NEW DELHI (Reuters) - Trade powers on Thursday injected new urgency into sluggish negotiations for a new global free trade treaty which they said they would aim to hammer out by the end of 2007.
Ministers from Brazil, the European Union, India, the United States, Australia and Japan, the so-called Group of Six (G6), promised to speed the search for understandings in the crucial areas of farm and industrial goods and services.
“We believe that by intensifying our work, we can reach convergence and thus contribute to concluding the round by the end of 2007,” they said in a statement.
They will meet again in mid-May, although they set no date nor place. However, trade ministers have traditionally attended the annual gathering of the Organisation for Economic Cooperation and Development (OECD) in Paris set for May 14-15.
“The success of this meeting demonstrates that there is a shared sense of responsibility and a shared sense of urgency,” said U.S Trade Representative Susan Schwab.
“If we can translate the shared sense of urgency into action, it’s a realizable goal,” she said of the end-year goal.

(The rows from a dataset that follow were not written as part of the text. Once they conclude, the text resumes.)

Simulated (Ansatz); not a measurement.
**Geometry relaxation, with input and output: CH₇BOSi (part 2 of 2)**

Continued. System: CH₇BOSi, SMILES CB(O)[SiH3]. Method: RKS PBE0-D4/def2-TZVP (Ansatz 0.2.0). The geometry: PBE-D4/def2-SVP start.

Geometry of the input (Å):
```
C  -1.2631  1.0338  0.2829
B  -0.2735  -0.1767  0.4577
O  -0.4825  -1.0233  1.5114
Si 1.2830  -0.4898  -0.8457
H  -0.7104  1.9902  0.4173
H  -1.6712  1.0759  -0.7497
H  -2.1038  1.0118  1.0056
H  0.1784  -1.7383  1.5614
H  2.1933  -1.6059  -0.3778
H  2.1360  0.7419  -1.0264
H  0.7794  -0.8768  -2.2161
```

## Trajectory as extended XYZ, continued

Earlier, Brazil’s Foreign Minister Celso Amorim said the talks made progress on what the next steps should be, but there was no discussion of the key numbers in areas such as farm subsidies and industrial tariffs that will be needed for a deal.
Since its launch in 2001, the World Trade Organisation’s (WTO) Doha round has missed deadline after deadline as negotiators struggle to find common ground, mostly on farming, but also on market access for industrial goods and services.
Patience is wearing thin among other countries in the 150-member WTO as they wait for convergence among the countries which have taken the lead in seeking a deal aimed at boosting economic growth and offering millions an escape from poverty.
BREAKTHROUGH WITHIN WEEKS
Setting an end-year deadline means a breakthrough is needed within weeks and full blueprint by around July because months of detailed work separate a draft pact from a full treaty.
“If we don’t have a breakthrough by June 30, we can forget the deal,” said one Indian government official.
The WTO negotiations all but collapsed last year over the continuing deep differences, particularly in agriculture.
Key sticking points have been how far the United States is prepared to go in cutting farming subsidies and how far developing nations like India and Brazil will allow access to their markets in agriculture and industrial products.
“The key to the quiet conversations is the ability to talk about ‘what ifs’? It’s a ‘what if’ conversation,” said Schwab.
For Washington, any breakthrough had to include more market access on agriculture, industry and services.
“Because if you don’t have a breakthrough on the market access part of the trade negotiations, none of the rest of it can come together,” she said.
But it was not clear how much, if any, progress had been made on the divisive issues, with Indian officials grumbling that the Americans were asking too much and offering too little.
“She (Schwab) wants to take a shopping basket of goods to the Congress so that she can convince them,” said one senior Indian official.
Special U.S. presidential powers to negotiate on trade, so-called “fast-track” authority, lapse on June 30 and some negotiators argue a breakthrough in the WTO talks is needed before then to encourage Congress to renew them.